ASX investors have a new wall of worry to overcome this year. Global fund managers are turning bearish as the eight-year bull market is starting to look long in the tooth!
A survey of fundies undertaken by Bank of America Merrill Lynch (BAML) and reported in the Australian Financial Review makes for sombre reading with institutional investors slashing their expectations for corporate earnings over the next year as sentiment turns bearish.
Local investors aren't perturbed with the S&P/ASX 200 (Index:^AXJO) (ASX:XJO) index jumping 0.8% at the time of writing as the fundamentals for our stocks look positive head of next month's profit reporting season.
But investors should take heed. The Australian economy and our blue-chip stocks are heavily reliant on the global economy to turn a buck.
Slowing overseas growth will directly impact on our market with local favourites like gaming machine maker Aristocrat Leisure Limited (ASX: ALL), logistics group Brambles Limited (ASX: BXB), investment bank Macquarie Group Ltd (ASX: MQG) and national carrier Qantas Airways Limited (ASX: QAN) not only exposed to international markets but also having highly cyclical businesses.
The latest survey found that fundies are pulling money out of equities as the threat of a global trade war and higher interest rates has added to their downbeat outlook for stocks.
Expectations for faster world growth are now at their lowest level since February 2016, noted BAML.
Furthermore, the survey found that the highly revered FAANG stocks – which are made up of Facebook, Apple, Amazon, Netflix, and Google – and Chinese tech heavy-weights Baidu, Alibaba and Tencent, represent the most crowded trade.
A crowded trade is when most investors have bet on the same thing and is seen as an early indicator of an impending sell-off.
This should worry ASX investors as this group of US-listed tech stocks have propelled global share markets higher. Their collapse will send a wave of pessimism on risk assets, which in turn will likely sink our local market.
Even our local bank stocks like Commonwealth Bank of Australia (ASX: CBA), Westpac Banking Corp (ASX: WBC), Australia and New Zealand Banking Group (ASX: ANZ) and National Australia Bank Ltd. (ASX: NAB) won't be immune even as their businesses are domestically focused.

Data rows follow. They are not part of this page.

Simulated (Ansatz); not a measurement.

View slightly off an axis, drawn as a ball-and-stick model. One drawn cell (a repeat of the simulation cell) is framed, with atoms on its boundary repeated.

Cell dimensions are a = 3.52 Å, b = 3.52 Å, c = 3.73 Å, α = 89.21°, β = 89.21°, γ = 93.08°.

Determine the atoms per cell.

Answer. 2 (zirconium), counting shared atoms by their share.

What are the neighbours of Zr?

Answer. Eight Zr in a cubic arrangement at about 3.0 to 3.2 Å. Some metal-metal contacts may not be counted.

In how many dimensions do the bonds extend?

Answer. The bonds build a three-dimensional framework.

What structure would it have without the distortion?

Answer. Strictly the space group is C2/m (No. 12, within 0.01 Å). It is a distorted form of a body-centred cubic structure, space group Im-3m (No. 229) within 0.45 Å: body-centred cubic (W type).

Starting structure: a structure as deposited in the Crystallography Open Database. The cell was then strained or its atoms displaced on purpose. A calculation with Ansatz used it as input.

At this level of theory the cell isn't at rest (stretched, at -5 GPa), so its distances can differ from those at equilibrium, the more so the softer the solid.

This is because the big four have an overreliance on international investors to fund their operations. If these overseas backers turn bearish, funding costs for our banks will spike higher.
But this isn't the time to throw in the towel on stocks. I suspect we will see an easing in trade tensions and the US Federal Reserve chair Jerome Powell has told the US senate that the Fed is in no rush to lift rates if the global trade war deepens.
In other words, be alert but not alarmed.